The bulls have been firmly in control since the Europen Central Bank (ECB) induced rally off the December 19 low in stocks. However, last week's capitulation selling in the VIX and current divergences between the S&P 500 and Transports have opened a crack in the bearish door. We believe a news item, such as the lack of progress made at this weekend's G20 summit, is needed to give the bears some traction.
The VIX measures implied volatility for the S&P 500 over the next 30 days. When the VIX is at low levels, it tells us the market is not concerned about a volatile pullback or negative headlines. Therefore, the VIX is another way to monitor market sentiment. Sentiment can be a powerful contrary indicator when the level of bullishness reaches extremes (or when the VIX reaches extremes).
The VXX ETN has a strong correlation to the VIX. VXX dropped 8.32% on February 23 telling us we may be nearing the level of maximum complacency in terms of bullishness. A strong reversal this week in VXX would add to our concerns relative to a possible pullback in stocks (NYSEARCA:SPY).
The video below mainly focuses on the current oversold nature of the VIX and the possible ramifications for stocks. Recent DeMark trend exhaustion signals for the VIX are discussed within the context of historical signals. Other video topics include a bearish divergence in the Transportation Average and the next round of money printing in Europe.

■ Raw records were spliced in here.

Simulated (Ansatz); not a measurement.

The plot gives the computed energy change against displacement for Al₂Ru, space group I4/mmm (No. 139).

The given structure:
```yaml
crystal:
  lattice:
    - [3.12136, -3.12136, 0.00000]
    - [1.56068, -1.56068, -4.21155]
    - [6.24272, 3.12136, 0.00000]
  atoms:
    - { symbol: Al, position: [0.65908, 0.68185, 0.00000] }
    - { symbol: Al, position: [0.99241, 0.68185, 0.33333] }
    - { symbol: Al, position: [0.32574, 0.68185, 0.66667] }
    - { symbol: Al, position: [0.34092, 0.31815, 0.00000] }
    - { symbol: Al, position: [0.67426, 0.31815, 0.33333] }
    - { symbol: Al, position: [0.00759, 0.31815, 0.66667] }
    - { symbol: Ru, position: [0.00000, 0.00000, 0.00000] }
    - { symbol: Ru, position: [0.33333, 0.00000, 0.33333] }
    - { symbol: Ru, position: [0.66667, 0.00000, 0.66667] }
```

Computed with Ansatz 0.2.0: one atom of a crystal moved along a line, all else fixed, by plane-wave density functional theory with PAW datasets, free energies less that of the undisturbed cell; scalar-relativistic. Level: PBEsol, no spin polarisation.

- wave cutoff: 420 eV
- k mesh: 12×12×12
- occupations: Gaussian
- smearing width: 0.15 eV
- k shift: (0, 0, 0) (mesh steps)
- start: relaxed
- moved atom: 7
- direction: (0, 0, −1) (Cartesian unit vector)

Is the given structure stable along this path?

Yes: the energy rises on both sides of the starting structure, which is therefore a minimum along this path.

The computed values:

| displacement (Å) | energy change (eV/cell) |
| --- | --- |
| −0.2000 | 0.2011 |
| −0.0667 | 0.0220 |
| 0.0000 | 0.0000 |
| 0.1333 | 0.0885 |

After you click play, use the button in the lower-right corner of the video player to view in full-screen mode. Hit Esc to exit full-screen mode.
The aforementioned bearish divergence between the Dow Jones Transportation Average and the S&P 500 is shown below. Note how peaks in the S&P 500 (top) and Transports (bottom) have tended to occur in unison in recent months (see blue-dotted vertical lines). The current market breaks the pattern with the Transports already experiencing a 5.5% pullback since early February (see red box right side).
The video above covers the always-important calendar of events in Europe. The most important and potentially market moving event is Wednesday morning's announcement of the European Central Bank's second round of unlimited three-year loans for banks. While the bias for money-printing exercises is always bullish, a smaller than expected tapping of the ECB's generous facility could disappoint markets addicted to central bank liquidity.
As we outlined in a December video, the debt levels in Europe will most likely remain problematic for investors for years to come. However, the strong market trends we cited last week are often associated with brief corrections followed by more upside.
The market's bias near month-end also tends to be bullish, which means any pullback could be muted early in the week. Our base case looks for an S&P 500 pullback in the range of 5.5% to 11.0%, with a more shallow correction being the higher probability outcome. Should a pullback occur, we will be looking at leading markets and sectors as possible buy candidates, including technology (NASDAQ:QQQ), homebuilders (NYSEARCA:XHB), consumer discretionary (NYSEARCA:XLY), small caps (NYSEARCA:IJR), and mid-caps (NYSEARCA:IJK). During any pullback, a spike in VXX is also worth keeping an eye on.